From mboxrd@z Thu Jan  1 00:00:00 1970
From: sid@reserved-bit.com (Siddhesh Poyarekar)
Date: Thu, 28 Jan 2016 22:16:31 +0530
Subject: [PATCH] arm64: Add support for Half precision floating point
In-Reply-To: <20160128160747.GN775@arm.com>
References: <1453823566-26742-1-git-send-email-suzuki.poulose@arm.com>
 <20160126160257.GB28238@arm.com> <56A79D17.2000009@arm.com>
 <20160126165538.GC22776@devel.intra.reserved-bit.com>
 <20160128160747.GN775@arm.com>
Message-ID: <20160128164631.GC17552@devel.intra.reserved-bit.com>
To: linux-arm-kernel@lists.infradead.org
List-Id: linux-arm-kernel.lists.infradead.org

On Thu, Jan 28, 2016 at 04:07:48PM +0000, Will Deacon wrote:
> My understanding was that libc needed this information extremely early
> on (i.e. before it could even issue system calls), and therefore such
> an approach would be in addition to the proposal here. Am I mistaken?

Not really, glibc will need this information before it can call any of
the ifunc-selected functions, i.e. typically string and some math
functions.  System calls are not an issue since we don't have
microarchitecture-specific system calls.  Suzuki's patch works just
fine, just that to make sure that we're selecting the correct routine,
we may (in the worst case) have to traverse the /sysfs directories to
get information from all of the cpu files.  A single file with all
that information would be much better performance-wise.

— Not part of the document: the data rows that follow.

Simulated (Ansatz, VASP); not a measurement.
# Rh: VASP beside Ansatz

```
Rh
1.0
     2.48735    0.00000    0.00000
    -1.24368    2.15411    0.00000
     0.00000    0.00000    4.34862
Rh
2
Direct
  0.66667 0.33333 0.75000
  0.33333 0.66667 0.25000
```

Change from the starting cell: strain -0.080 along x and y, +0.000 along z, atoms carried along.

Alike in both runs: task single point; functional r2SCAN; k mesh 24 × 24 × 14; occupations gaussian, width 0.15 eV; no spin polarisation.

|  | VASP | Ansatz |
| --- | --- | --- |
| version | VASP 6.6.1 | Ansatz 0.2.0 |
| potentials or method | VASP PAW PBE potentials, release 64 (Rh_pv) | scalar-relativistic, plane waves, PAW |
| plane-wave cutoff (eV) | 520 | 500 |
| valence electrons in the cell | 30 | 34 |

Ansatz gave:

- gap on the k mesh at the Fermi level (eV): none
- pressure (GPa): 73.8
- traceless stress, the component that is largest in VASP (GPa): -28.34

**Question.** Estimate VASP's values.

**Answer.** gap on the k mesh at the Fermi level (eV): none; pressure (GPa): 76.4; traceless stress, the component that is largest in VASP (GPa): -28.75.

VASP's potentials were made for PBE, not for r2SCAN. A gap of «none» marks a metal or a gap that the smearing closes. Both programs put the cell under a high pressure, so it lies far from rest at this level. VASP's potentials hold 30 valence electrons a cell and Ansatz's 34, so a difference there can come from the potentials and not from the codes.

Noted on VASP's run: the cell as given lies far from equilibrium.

> I'm not at all keen on adding a data ABI to the vDSO. I think people
> tried similar things in the past (something on PPC?) and have horror
> stories from that.

It does not have to be a data ABI, it could be a set of functions that
initialize an opaque context and iterate through the cpu data for each
call, something that would allow me to do this:

    cpu_info_context_t *ctx = cpu_info_init_context ();
    unsigned long midr;

    while ((midr = cpu_info_next_midr (ctx)) != 0)
      {
        /* Do stuff.  */
      }

> The architecture makes no guarantees about what will and won't be used
> in different configurations, so we shouldn't try to derive this from the
> MIDR. Even if you figure out a heuristic for today's platforms, it won't
> necessarily hold true in the future.

Another approach could be vendor confirmation that they would never
release cores with the same MIDR value in different configurations.
That is to say, a PE with a specific MIDR value will always be in a
homogenous system and will never be part of a big.little
configuration.  The microarchitecture routines are essentially
vendor-specific, so getting this assurance from them should be
sufficient, shouldn't it?

> By "directory traversal" are you only referring to the /sys portions
> of this? I'm *much* more interested in the utility of the MRS emulation
> part, since that's what could effectively replace HWCAPs in the future.

The MRS emulation may be sufficient for the case where the system is
homogenous and the vendor states that the midr will never be used in a
heterogenous configuration.  If not, we will have no choice but to
traverse the /sys directories to find the midr for all online cpus and
make that decision.

> As for big/little, the kernel view has been pretty consistent on that:
> we will expose a "sanitised" view of the registers (as described in the
> Documentation along with the patch) where we can, and for the per-CPU
> registers such as MIDR, you will read the current CPU register (which
> is why those registers are also exposed in sysfs).

That's a reasonable approach, my only point of contention was to find
a faster alternative to the directory traversal.

Siddhesh